The charade under way in Crimea has a predictable outcome, and it has historical antecedents. A referendum on whether to return the Crimean peninsula to Russia is likely to be rigged and, even it it’s not, it will be illegal.
As President Obama observed on Thursday, any debate over Crimea’s future necessarily requires a prominent role for the Ukraine government, and that is not what Vladimir Putin and the pro-Russian agitators in Crimea have in mind. For them, think Austria in 1938.
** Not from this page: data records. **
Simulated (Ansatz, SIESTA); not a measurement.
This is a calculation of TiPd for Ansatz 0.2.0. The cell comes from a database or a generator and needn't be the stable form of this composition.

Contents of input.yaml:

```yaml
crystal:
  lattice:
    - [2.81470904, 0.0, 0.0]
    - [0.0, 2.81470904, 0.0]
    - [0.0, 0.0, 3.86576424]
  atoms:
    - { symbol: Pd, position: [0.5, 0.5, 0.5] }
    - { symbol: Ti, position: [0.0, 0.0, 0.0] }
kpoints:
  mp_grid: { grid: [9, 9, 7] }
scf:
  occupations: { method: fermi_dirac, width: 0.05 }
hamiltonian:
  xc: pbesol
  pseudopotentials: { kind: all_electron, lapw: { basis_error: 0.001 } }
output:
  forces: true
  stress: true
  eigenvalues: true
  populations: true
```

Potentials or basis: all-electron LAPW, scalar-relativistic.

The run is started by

The Anschluss, as it became known, was the illegal German occupation and annexation of its neighbor Austria. It’s not a perfect analogy, but close enough to justify comparisons between Russia’s maneuvers today and those of prewar Nazi Germany. Back then a March referendum on the question of annexation was rendered moot when, a day before the planned vote, Austrian Nazis seized control of the government. Soon after, German troops entered Austria and a phony vote was held, upholding the annexation of their country. Germany cynically claimed that more than 99 percent of Austrians voted in favor of the loss of their sovereignty.
If that’s what Putin and his supporters have in mind for Crimea, there is little that anyone else can do about it. Indeed, it’s easy to imagine that this was the endgame that Putin had in mind when he interfered last year with Ukraine’s plans to form a closer alliance with the European Union. This, after all, is the man who still grieves over the breakup of the Soviet Union.
“The proposed referendum on the future of Crimea would violate the constitution and violate international law,” Obama said. “We are well beyond the days when borders can be redrawn over the heads of democratic leaders.”
The problem is what to do about it. The United States is making the moves that it can, pledging $1 billion in aid to Ukraine while freezing the assets and blocking the U.S. visas of anyone determined to have impeded democracy, contributed to violence or engaged in corruption in Ukraine. The European Union has also offered at least $15 billion in aid.
The Obama administration is also looking at accelerating efforts to export natural gas to Ukraine in an effort to undercut the economic influence of Russia, which depends upon energy exports for up to half the government’s revenues.
In addition, Defense Secretary Chuck Hagel has sent warplanes to patrol the skies over Latvia, Estonia and Lithuania, at the request of those countries. He has also boosted training flights with the Polish military. Poland is Ukraine’s western neighbor.
It would be a mistake – Putin’s mistake – if this crisis escalates into a military confrontation. While U.S. flights in the region could be seen as a provocation, they are more likely to help contain Putin’s wild ambitions, whatever they may be.
It will be important for all to remember that the importance of ending this crisis has to take precedence over domestic politics and even over the urge to punish Russia. Putin is more likely to pull back if he is given a graceful exit from the mess he caused.
Or maybe he doesn’t want that. Maybe he’s a throwback not just to the Soviet Union, but to March of 1938.